Workload identity federation removes the secret from CI. Instead, your pipeline receives a short-lived OIDC ID token from the CI platform (GitHub, GitLab, etc.). Thalassa Cloud validates that token and, if it matches your rules, returns a bearer access token that acts as a specific service account.

In one sentence: your CI job proves who it is with a JWT; Thalassa Cloud checks that proof and issues a token that impersonates a service account you configured.

How the flow works

    sequenceDiagram
    participant CI as CI platform
    participant TC as Thalassa Cloud API
    participant SA as Service account

    CI->>CI: Job starts, issues OIDC ID token
    CI->>TC: POST /oidc/token (ID token + org + SA ID)
    TC->>TC: Verify signature (JWKS), issuer, audience, claims
    TC->>CI: Bearer access token (short-lived)
    CI->>TC: API call with bearer token
    TC->>SA: Evaluate SA roles + token scopes
    TC->>CI: Response

CI platform issues an ID token — A signed JWT that describes the job (repository, branch, environment, etc.).
Pipeline exchanges the token — Sends the ID token to https://api.thalassa.cloud/oidc/token.
Thalassa Cloud validates and matches — Checks the signature, issuer, audience, and claim rules on the federated identity.
Bearer token is returned — A short-lived Thalassa Cloud access token scoped to the service account.
API calls use the bearer token — Same as any other Thalassa Cloud API authentication.

The cast of characters

Component	What it is	Where you configure it
CI platform	GitHub Actions, GitLab CI, or another OIDC issuer	Your pipeline YAML
Identity provider	Trust relationship with an external OIDC issuer (issuer URL + JWKS)	IAM → Identity Providers
Service account	Non-human identity with IAM roles	IAM → Service Accounts
Federated identity	Rules linking an identity provider to a service account	Service account → Federated Identities
OIDC ID token	Short-lived JWT from the CI platform	Issued automatically by CI
Bearer access token	Short-lived Thalassa Cloud token after exchange	Returned by `/oidc/token`

Why two configuration steps?

Engineers often ask why there is both an identity provider and a federated identity. They serve different purposes:

Step	Scope	Purpose
Identity provider	Organisation-wide, reusable	“We trust tokens signed by GitHub” — defines the issuer and how to verify signatures (JWKS)
Federated identity	Per service account	“Only `repo:myorg/myapp:ref:refs/heads/main` may impersonate SA `ci-deploy`” — defines who can exchange tokens and what scopes the result gets

One identity provider (e.g. github-actions) can back many federated identities on different service accounts, each with different claim matching rules.

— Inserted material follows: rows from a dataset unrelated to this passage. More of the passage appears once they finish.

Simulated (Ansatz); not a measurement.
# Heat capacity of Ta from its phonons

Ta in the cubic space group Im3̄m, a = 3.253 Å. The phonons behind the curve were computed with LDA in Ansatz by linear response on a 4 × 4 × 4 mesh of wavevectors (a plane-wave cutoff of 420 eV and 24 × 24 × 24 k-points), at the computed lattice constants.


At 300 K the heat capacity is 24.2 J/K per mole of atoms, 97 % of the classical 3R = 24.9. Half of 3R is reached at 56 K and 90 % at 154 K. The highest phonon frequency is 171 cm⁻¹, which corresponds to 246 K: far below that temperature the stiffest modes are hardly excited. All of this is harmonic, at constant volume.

OIDC federation vs access credentials

	Access credentials	OIDC workload federation
Secret in CI?	Yes — client ID and secret stored in secrets/variables	No — only organisation ID and service account ID (not secrets)
Token lifetime	Long-lived until revoked	Short-lived (default 1 hour, configurable)
Rotation	Manual — create new credentials, update CI, revoke old	Automatic — each job gets a fresh ID token
Blast radius if leaked	High — works from anywhere until revoked	Limited — only jobs matching your claim rules can exchange
Setup complexity	Low	Higher — identity provider + federated identity + pipeline config
Auditability	Harder to tie API calls to a specific repo/branch	Claim rules tie access to repository, branch, or environment
Recommended for	Local dev, quick tests, legacy integrations	Production CI/CD (GitHub Actions, GitLab CI, etc.)

For production pipelines, use OIDC federation. Use access credentials when you need a simple static secret for a system that cannot obtain OIDC ID tokens (for example, a long-running service outside CI).

See Service Accounts for creating and managing access credentials.

Three layers of access control

After a successful token exchange, three separate mechanisms control what the pipeline can do. Confusing these is a common source of “token exchange worked but API call failed” issues.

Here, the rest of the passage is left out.